A Palace Made of Bluegrass

One day in the late 1880s a train chugged through the lush countryside of southwestern Iowa near Creston. Seth Macy looked out his train window at the cattle and horses grazing in the fields of bluegrass. He knew that bluegrass was an excellent food for livestock. And he knew that nowhere did bluegrass grow better than in southwestern Iowa. He was impressed with the beauty and prosperity of the land and with the hard work of the farmers. Back at his job on a Des Moines newspaper, he remembered his conversations with the farmers:

The more I saw the more I kept saying to the people, why don't you advertise the advantages of your soil and climate? California cannot beat what you have here. The most stupid thing is that hundreds of home seekers have passed through this beautiful region of southern Iowa and never found out what a good country it is. . . . I was so charmed with what I saw that I wanted to turn farmer at once. . . . If I had to live anywhere but in Des Moines, I would live in the blue grass regions that I have just visited, raise fruit, grow rich and die happy.

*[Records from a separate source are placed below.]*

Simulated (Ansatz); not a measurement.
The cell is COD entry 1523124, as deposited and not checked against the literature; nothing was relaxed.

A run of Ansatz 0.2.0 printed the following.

Bigger and better every year

Seth Macy was not the only one who wanted to promote southwestern Iowa. People from 18 counties in the Bluegrass League joined together in 1889 to build a bluegrass palace on the Union County Fairgrounds. It was enlarged in 1890 to three times its original size and was used until 1892. The palace faced east, and in the morning sun the sweet smells of the bluegrass and wildflowers on the palace walls must have attracted honeybees as well as sightseers.

For the best view of the fairgrounds, visitors climbed up to the wide suspension bridges that stretched between the palace towers. From there they could watch the horses speeding around the bend of the racetrack.

Interior designs

Inside the palace the crowds listened to politicians' speeches and band concerts. All kinds of exhibits were on display—from log cabins to temples, from timber wolves and wildcats (probably stuffed), to silkworm cocoons. Models of animals and buildings were constructed of the area's crops and lumber (56 different kinds of trees grew in southwestern Iowa then). Even the students of Osceola and Chariton exhibited their homework.

After 1892 the palace wasn't used anymore. The idea was given up. But for a few years the palace on the Union County Fairgrounds had been the pride of Iowa's Bluegrass Country.


  • Ginalie Swaim, Ed., “A Palace Made of Bluegrass,” The Goldfinch 6, no. 1 (October 1984): 12.